Exhibition tells the story of the weaving workshop in the Bauhaus
The First Art Newspaper on the Net    Established in 1996 Thursday, December 5, 2024


Exhibition tells the story of the weaving workshop in the Bauhaus
The exhibition Craft becomes Modern. The Bauhaus in the Making tells the story of the workshops from the perspective of craft in the original setting, the weaving workshop in the Bauhaus building in Dessau.



DESSAU.- Hammering, planing, sawing and weaving – it was pretty loud and dusty in the workshop wing of the School of Design, the Bauhaus Dessau. Although conceived as ‘laboratories for industry’, a great deal was still done by hand in the Dessau workshops.

The exhibition Craft becomes Modern. The Bauhaus in the Making tells the story of the workshops from the perspective of craft in the original setting, the weaving workshop in the Bauhaus building in Dessau. At the Bauhaus the relationships between art, applied art, industrial production and craft were discussed in more radical terms than elsewhere. And the backdrop to these domains, the economic and political situation in the Weimar Republic on which the school was dependent and in which it also aimed to actively intervene, had a far greater influence on the fate of this institution than any other.

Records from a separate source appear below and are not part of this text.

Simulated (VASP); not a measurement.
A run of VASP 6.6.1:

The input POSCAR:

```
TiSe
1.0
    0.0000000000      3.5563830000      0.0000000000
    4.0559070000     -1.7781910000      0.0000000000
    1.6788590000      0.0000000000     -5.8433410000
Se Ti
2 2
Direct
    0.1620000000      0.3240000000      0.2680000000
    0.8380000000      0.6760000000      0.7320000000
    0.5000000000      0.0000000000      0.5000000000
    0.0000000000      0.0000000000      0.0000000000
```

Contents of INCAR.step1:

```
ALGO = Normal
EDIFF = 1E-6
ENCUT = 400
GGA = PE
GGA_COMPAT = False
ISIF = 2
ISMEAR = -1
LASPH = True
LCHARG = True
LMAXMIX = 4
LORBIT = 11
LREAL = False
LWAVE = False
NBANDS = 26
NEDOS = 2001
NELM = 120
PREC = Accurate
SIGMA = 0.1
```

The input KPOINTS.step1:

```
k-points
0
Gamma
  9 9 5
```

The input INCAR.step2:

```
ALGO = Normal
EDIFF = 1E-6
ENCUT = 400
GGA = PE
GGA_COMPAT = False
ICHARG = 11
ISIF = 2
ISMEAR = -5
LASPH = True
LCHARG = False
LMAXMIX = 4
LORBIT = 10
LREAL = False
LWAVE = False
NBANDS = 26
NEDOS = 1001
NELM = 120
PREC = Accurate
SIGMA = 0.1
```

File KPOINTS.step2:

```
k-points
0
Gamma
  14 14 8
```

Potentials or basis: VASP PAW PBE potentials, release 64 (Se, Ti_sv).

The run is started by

The leitmotif for the exhibition, which is divided into five thematic sections, is the quest to redefine craft at the Bauhaus as utopian – as a critique of, but also in coexistence with, industrial culture. Ultimately, this was about finding creative ways forward in a social setting in which the distance between everyday things and their makers and users had grown. As controversial as the ideas and concepts of craft at the Bauhaus Dessau were, they shared a concern about mankind’s agency. A similar situation appears to prevail today: Embroidery, do-it-yourself and the digital crafts have ceased to be contradictory and now offer scenarios for human initiative in a world shaped by digitalisation, globalisation and technology.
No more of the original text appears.